Posted by Chris Hostetter <ho...@fucit.org>.
: leaks, etc.).  (Speaking of which, could anyone with more Lucene/Solr
: experience than I comment on the performance characteristics of the
: locallucene implementation mentioned on the list recently?  I've taken
: a first look and it seems reasonable to me.)

i cna't speak for anyone else, but i haven't had a chacne to drill into it 
yet.

: Using a function query, as Yonik suggests above, is another approach.
: But to get a true sort, you have to boost the original query to zero?

or a very close approximation there of (0.000001 perhaps)

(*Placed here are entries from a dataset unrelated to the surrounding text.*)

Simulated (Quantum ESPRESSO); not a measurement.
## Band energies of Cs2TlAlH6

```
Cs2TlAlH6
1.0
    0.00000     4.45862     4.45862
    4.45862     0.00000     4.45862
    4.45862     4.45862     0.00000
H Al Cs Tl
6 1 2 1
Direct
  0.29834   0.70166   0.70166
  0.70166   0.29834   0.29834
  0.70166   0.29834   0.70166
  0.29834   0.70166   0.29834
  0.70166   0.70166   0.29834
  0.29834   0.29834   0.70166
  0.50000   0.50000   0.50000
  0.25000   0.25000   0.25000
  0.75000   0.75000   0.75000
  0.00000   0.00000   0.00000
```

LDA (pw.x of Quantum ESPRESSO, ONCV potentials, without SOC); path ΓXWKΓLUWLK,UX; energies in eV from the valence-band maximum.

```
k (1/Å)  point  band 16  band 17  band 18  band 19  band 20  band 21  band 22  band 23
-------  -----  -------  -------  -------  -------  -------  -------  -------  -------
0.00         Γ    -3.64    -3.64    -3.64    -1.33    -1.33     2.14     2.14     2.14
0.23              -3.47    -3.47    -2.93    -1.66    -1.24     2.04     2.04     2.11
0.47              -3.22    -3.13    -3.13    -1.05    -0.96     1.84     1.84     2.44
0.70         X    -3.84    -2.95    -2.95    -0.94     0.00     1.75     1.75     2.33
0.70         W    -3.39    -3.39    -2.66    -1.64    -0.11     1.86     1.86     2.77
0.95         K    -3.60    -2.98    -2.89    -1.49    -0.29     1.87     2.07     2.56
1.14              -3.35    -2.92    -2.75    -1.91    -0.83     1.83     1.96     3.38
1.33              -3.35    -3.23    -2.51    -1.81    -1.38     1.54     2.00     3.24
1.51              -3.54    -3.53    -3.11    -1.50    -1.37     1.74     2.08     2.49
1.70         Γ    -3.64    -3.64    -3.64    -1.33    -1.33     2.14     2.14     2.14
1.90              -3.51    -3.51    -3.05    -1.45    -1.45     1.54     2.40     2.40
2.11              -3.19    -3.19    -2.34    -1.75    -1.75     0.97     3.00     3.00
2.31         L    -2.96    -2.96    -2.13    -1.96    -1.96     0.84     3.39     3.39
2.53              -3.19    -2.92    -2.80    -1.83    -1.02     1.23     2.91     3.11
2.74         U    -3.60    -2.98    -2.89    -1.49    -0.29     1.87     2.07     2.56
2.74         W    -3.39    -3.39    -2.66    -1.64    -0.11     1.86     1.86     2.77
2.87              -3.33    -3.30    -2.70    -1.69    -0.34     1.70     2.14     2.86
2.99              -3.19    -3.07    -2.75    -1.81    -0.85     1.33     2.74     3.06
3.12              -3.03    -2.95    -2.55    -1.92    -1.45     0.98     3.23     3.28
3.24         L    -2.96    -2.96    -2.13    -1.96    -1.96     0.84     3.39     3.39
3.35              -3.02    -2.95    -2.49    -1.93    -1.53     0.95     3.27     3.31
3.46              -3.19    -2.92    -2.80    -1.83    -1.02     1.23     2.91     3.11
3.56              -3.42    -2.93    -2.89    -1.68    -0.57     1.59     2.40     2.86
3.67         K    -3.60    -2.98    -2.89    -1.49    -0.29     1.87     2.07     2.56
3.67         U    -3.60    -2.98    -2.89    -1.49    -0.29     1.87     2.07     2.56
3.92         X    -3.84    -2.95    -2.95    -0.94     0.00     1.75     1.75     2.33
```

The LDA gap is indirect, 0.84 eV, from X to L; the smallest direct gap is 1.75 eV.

keep in mind: a "true" distance sort while easy to explain may not be as 
useful as a sort by score where the distance is factored into the score 
... there have been some threads about this on the java-user list in the 
past and it's been discussed that a really relevant result 2 miles away is 
probably better then a mildly relevent result 1.5 miles away ... that's 
where a function query with well choosen boosts might serve you better.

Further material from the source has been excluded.